BIG-MAP has developed an active learning algorithm to speed up the segmentation of battery electrodes. Capturing the complex 3D microstructures can give insight about their operational properties and dynamic changes that occur during cycling. However, segmentation with the near-perfect accuracy required is a challenging task. We use a deep learning algorithm, a U-Net for segmentation and employ active learning to minimize the needed for training data.
Battery electrodes have a complex 3D microstructure, with a near-random spatial organization, which in turn affects their operational properties. Moreover, during cycling, dynamic changes occur in the material’s microstructure. These changes can be investigated with non-destructive 3D imaging techniques, such as X-ray tomography, which produce large experimental datasets at each acquisition/time-step to obtain final 3D volumetric reconstructions with sufficiently high resolution. In a raw 3D volume obtained through tomography, each voxel has a value which can be linked to a material in the sample. Segmentation is the process of attributing a phase to each voxel in the raw volume.
Quantitative analysis requires the segmentation to be precise as this strongly influences the ultimate analysis precision and fidelity. Thus, segmentation of tomographic datasets for quantitative analysis is then a long and challenging process. For complex microstructures, standard segmentation algorithms tend to fall short when aiming for the highest fidelity; machine learning models can then be investigated to improve this. The best results seem to come from either highly specific algorithms or U-Net like based CNNs, both of which are very time consuming, human intensive and require specific setups.
With our algorithm we aim to substantially reduce the human annotations needed by only annotating the data that benefits the model the most. In the initial step, a small number of images are annotated roughly (greatly cutting down the time needed compared to a precise annotation). We also have a large pool of unlabeled data from which we aim to only annotate the samples that will increase the accuracy the most.

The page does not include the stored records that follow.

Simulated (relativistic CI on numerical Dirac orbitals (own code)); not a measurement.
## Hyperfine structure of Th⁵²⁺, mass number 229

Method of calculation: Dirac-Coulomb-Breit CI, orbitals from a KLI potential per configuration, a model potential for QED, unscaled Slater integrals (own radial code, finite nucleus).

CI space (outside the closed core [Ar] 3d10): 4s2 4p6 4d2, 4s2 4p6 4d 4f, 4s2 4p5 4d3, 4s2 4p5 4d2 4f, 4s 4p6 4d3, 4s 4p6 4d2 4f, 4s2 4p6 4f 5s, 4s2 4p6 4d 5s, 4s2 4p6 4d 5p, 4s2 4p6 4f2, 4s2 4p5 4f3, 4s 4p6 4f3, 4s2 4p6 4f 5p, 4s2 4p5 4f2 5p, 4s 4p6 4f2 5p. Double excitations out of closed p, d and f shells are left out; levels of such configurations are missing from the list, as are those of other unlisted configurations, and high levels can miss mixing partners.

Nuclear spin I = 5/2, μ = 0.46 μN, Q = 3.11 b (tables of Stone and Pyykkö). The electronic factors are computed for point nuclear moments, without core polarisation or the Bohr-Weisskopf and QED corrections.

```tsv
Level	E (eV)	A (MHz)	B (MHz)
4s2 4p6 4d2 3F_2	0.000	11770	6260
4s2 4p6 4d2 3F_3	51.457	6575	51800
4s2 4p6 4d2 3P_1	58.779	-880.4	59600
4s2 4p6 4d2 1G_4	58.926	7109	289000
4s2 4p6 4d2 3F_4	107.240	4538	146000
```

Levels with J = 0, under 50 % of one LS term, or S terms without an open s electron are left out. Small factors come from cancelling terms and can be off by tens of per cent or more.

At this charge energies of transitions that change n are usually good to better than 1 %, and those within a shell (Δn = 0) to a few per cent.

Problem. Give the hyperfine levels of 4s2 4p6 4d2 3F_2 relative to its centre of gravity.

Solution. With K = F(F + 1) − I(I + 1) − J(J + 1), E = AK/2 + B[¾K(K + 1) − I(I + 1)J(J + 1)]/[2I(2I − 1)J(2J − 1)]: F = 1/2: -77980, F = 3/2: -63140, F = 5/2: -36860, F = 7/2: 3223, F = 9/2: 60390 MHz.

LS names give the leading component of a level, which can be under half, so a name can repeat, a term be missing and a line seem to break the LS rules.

We train the model until it no longer improves with the initial data. The algorithm then surveys the unlabelled data pool and chooses the patches that will be most useful, i.e., will increase the accuracy of the model the most. It then outputs its initial guess of the segmentation to the user. The user corrects the segmentation and restarts the training. This process is repeated until either the needed accuracy is reached, or a predefined labelling budget is exhausted.
By only needing annotation for a fraction of the data and providing a suggestion for the segmentation, we can greatly reduce the time needed to annotate electrode microstructures, accelerating research and gaining new insights into how the geometric structure and microstructure of the electrode influence its behavior and are influenced by, e.g., cycling.